He is, simply stated, the NHL’s most lethal shootout artist.

Since the league implemented the shootout to decide tied games at the end of overtime, no other player has been more dangerous in the tiebreaker than Colorado’s Wojtek Wolski.

Most Shootout Goals
Single Season, NHL History
G     Player               Team      Season
10   Wojtek Wolski      COL         2008-09
10   Jussi Jokinen       DAL         2005-06
8     Viktor Kozlov       NJ            2005-06
8     Erik Christensen  PIT            2006-07
8     Mikko Koivu         MIN           2006-07
8     Ales Kotalik         BUF/EDM  2008-09

The Avalanche forward is 17-for-26 in shootouts during his career, the highest percentage (65.4%) of any player who has attempted at least 20 shots.  Wolski’s closest challenger, San Jose’s Joe Pavelski (58.3%, 14-of-24), would have to convert each of his next five attempts just to surpass that.

“I’ve been lucky enough to come up with a couple of moves that seem to work,” said Wolski earlier this season. “It’s just something I’ve been practicing for years and years. As a younger guy I did it in the OHL as well for four years. It’s something I’ve had to do for a while now.”

Wolski is coming off a 2008-09 campaign in which he tied the NHL record with 10 shootout goals in just 12 tries. He equaled the mark set by Jussi Jokinen, who went 10-for-13 with Dallas during the first year of the tiebreaker in 2005-06. Wolski ranked first among all skaters this season in both shootout goals and percentage (83.3%).

But shootout success is nothing new to Wolski, as he has converted at least 50% in each of his three NHL seasons.  The 23-year old went 4-for-8 in 2007-08 and 3-for-6 in 2006-07. To put that number in perspective, consider that the average percentage for the entire league this year was 33.7% and in four total seasons is 33.1%. 

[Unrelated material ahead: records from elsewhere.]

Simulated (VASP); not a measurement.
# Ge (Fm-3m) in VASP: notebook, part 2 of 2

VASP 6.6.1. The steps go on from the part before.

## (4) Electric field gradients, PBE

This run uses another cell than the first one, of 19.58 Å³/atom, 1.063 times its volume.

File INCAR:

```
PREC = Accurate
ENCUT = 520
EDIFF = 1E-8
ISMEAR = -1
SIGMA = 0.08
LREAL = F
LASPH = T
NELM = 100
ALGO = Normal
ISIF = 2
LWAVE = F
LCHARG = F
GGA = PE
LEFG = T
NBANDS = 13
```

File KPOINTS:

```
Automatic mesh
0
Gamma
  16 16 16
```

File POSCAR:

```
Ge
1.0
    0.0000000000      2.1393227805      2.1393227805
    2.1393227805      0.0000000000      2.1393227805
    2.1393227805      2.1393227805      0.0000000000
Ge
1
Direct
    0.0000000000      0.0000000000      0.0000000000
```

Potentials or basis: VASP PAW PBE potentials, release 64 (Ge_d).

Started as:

“Obviously I practice a lot and I try to ask the goalies for help as much as possible,” he says. “They usually try to give me little tidbits of information about the other goalie and sometimes about the ice conditions.”

Wolski’s individual success has led to team success as well. The Avalanche was just 3-6 in shootouts in 2005-06 but has rebounded to go 21-11 in Wolski’s three full seasons.  Colorado was 9-4 in shootouts this year, the second most wins in the league behind only the New York Rangers (10).

Highest Shootout Percentage, All-Time
minimum 20 attempts
Player                                 G       Att       Pct.
1.  Wojtek Wolski              17       26        65.4
2.  Joe Pavelski                14       24         58.3
3.  Vyacheslav Kozlov      23       40         57.5
4.  Erik Christensen         17       31         54.8
5.  Jussi Jokinen               22      41         53.7

His sheer numbers are impressive enough, but it’s his creativity that is even more impressive. Wolski uses a variety of moves on goaltenders, even coming up with new moves on the fly.

Case in point, the Avalanche’s 2-1 victory over Minnesota on March 12 at Pepsi Center. Wolski, who was Colorado’s first shooter as usual, realized goaltender Niklas Backstrom had probably seen most of his attempts, whether in person or on video. So, just as he was getting ready to skate to center ice, Wolski improvised.

“That’s something I just came up with right before the shootout,” he said after the game.  “I’ve done other moves that I like to do on (Backstrom) before. I’ve scored in Minnesota on the one-hander and once on the pull-back, once here in Denver on the pull-back, so I knew I had to do something new. I was thinking about going back hand but right before the shootout, I just thought of something and it worked.”

Wolski skated in, faked twice and then moved way out to his left, pulling Backstrom far out of position before shooting into a half-empty net. Watch Wolski's goal against Backstrom

“He has his go-to move and when goalies adjust, he’s able to use a number of other moves that are just as effective,” said Avalanche head coach Tony Granato.  “He really is difficult to face.”

It’s that kind of creativity which keeps goaltenders guessing and fans on their feet.

It’s what also makes him the NHL’s most dangerous man when it comes to shootouts.